On the fifth album, Puteraeon proves that Swedish death metal can always sound fresh and raw and doesn’t have to sound like Dismember or Entombed. At first, I didn’t know what to expect from the band because the current wave of Swedish death metal has become too dull for my taste; fortunately, the band delivers a staggering level of creativity on this album that will make you think otherwise.
Puteraeon was formed in 2008 by Jonas Lindblood (vocals, guitars), Rune Foss (guitars), Anders Malmström (drums), and Daniel Vandija (bass guitar). The consistent lineup has released four brutal studio albums. Musically, they don’t sound like Demonical or Entrails, and this album follows a different and fresh formula to work out the quality of the composition.
The opening instrumental intro “Miskatonic Expedition” was enough to convince me of the band’s songwriting direction and musical intellect. The band utilizes gloomy guitars, which bring a brooding feeling as if the music walks you through a novella.

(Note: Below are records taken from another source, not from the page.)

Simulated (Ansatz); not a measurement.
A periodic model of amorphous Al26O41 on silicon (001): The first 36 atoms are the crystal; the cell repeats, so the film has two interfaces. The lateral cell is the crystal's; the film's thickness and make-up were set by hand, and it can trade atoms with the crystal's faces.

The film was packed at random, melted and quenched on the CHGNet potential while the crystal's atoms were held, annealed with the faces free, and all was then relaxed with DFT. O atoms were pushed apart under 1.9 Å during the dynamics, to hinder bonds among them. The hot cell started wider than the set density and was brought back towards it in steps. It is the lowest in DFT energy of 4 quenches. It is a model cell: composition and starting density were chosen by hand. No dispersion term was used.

“The Land of Cold Eternal” is a brutal track that begins with powerful bass lines, savage riffing, and the drums showcasing its talent with the drum fills, double bass pedals that are layered by bleak and dismal guitar textures. Mixing aggression and Swedish death metal brutality, the drums pummel you with blast beats and keep the rapid tone of this song between heavy guitar chugs and dark chord patterns on “Remnants”.
The bone-breaking trademark of the band continues to churn out putrid filth. On “Horror on the Antarctic Plateau”, highlighting the varied guitar styles of Puteraeon, from the blasting drums to the inhuman growls and riffing heaviness right before the blasting sections pulverize you to ashes. Taking influences from classic death metal bands and even death doom, firmly rooted in the style of Bolt Thrower and Asphyx.
Puteraeon maintains brutality through firm song structure, with the songs mostly played in mid-tempo with some eerie and frightening guitar moments topped by monstrous growling. The opening riff to “Nameless City” is brutal and shows how the quartet maintains the Lovecraftian themes to create atmosphere with an epic touch of the lead guitar.
The piano intro for the “Gods of Unhallowed Space” was even more surprising. Puteraeon shows that their death metal brand can be varied. The song takes a mid-paced tempo through intense drumming and dual growling, while the guitar infuses a slow, gloomy dirge. The energetic tempo bursts on the following song, “The Rise of the Shoggoths”, before the churning riff breaks into fury.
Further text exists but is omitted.